Is It Already Fixed?

On Wednesday, Just the News reported that despite concerns from cybersecurity experts, the State of Georgia will not update its voting machines until after the 2024 election. Sounds like they are planning to close the barn door right after the horse leaves.

The article reports:

A nearly 2-year-old report was finally made public last week and showed Dominion voting machines had significant vulnerabilities, which led the Department of Homeland Security’s Cybersecurity and Infrastructure Security Agency (CISA) to issue a public advisory last year based on the findings.

However, Georgia election officials say that the machines won’t be updated until after the 2024 elections because it’s such a massive undertaking.

The report was completed in July 2021 by University of Michigan Professor of Computer Science and Engineering J. Alex Halderman with Professor Drew Springall, of Auburn University, and focused in part on vulnerabilities they found after examining Dominion’s ImageCast X Ballot Marking Devices for three months.

A redacted copy of the report was released June 14 by the U.S. District Court for the Northern District of Georgia, Atlanta Division. ​

The report was completed on behalf of the plaintiffs in the case of Curling v. Raffensperger and found the Dominion machines are vulnerable to vote flipping.

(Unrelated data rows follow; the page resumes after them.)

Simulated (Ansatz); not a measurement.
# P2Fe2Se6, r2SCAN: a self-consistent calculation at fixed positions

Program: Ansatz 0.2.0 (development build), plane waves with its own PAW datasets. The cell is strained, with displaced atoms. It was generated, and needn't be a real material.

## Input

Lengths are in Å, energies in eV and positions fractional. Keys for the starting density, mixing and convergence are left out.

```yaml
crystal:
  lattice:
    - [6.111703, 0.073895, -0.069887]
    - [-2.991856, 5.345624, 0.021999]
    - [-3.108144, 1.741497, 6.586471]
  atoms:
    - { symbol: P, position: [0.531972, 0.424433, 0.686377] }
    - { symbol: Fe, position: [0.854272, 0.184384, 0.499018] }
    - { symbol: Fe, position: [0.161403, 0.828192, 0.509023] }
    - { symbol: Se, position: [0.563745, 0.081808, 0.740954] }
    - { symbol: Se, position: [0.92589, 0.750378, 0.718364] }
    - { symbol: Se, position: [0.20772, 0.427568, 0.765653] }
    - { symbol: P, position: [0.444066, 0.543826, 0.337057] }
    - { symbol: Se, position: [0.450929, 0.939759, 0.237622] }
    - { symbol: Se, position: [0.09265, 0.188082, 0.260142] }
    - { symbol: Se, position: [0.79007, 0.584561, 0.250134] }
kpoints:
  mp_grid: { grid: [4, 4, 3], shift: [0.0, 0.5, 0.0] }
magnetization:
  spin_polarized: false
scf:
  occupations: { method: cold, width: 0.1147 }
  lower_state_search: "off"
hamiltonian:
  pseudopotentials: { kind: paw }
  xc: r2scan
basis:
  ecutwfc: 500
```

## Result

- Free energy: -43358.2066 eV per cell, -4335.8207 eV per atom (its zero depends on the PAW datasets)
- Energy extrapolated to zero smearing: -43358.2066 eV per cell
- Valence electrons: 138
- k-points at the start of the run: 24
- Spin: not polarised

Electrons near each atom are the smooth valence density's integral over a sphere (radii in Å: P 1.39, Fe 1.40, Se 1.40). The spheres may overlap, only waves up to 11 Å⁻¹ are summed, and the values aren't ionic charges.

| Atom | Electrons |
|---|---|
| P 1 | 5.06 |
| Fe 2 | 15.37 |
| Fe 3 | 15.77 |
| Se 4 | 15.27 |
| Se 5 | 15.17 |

Halderman suggested the machines were capable of being manipulated in mere minutes by bad actors, saying the QR codes on printed ballots could be altered and malware installed on individual machines “with only brief physical access.”

That sounds like a problem that really should be corrected before another election.

The article concludes:

However, in the judge’s order making the report public, she said CISA and the parties in the lawsuit agreed that the proposed redactions to the report appropriately safeguarded against election security concerns.

Dominion settled a lawsuit with Fox News in April for $787 million regarding claims made on the news station’s channel about the company’s voting machines.

Phill Kline, director of The Amistad Project, told Just the News on Wednesday that one of the problems with the issue of voting machines’ integrity in election systems is the disagreement among experts.

He also said officials overseeing elections don’t have the knowledge to understand how the machines work and have to rely on the companies that created them to make sure everything works properly.

“Machines are not transparent, and that’s the problem,” Kline said. He also said the transparency issue is a “key reason Americans are losing faith in elections,” and that they cannot get their questions answered about how elections are conducted  “in a manner that’s understandable.”

Are you convinced that there is not a problem?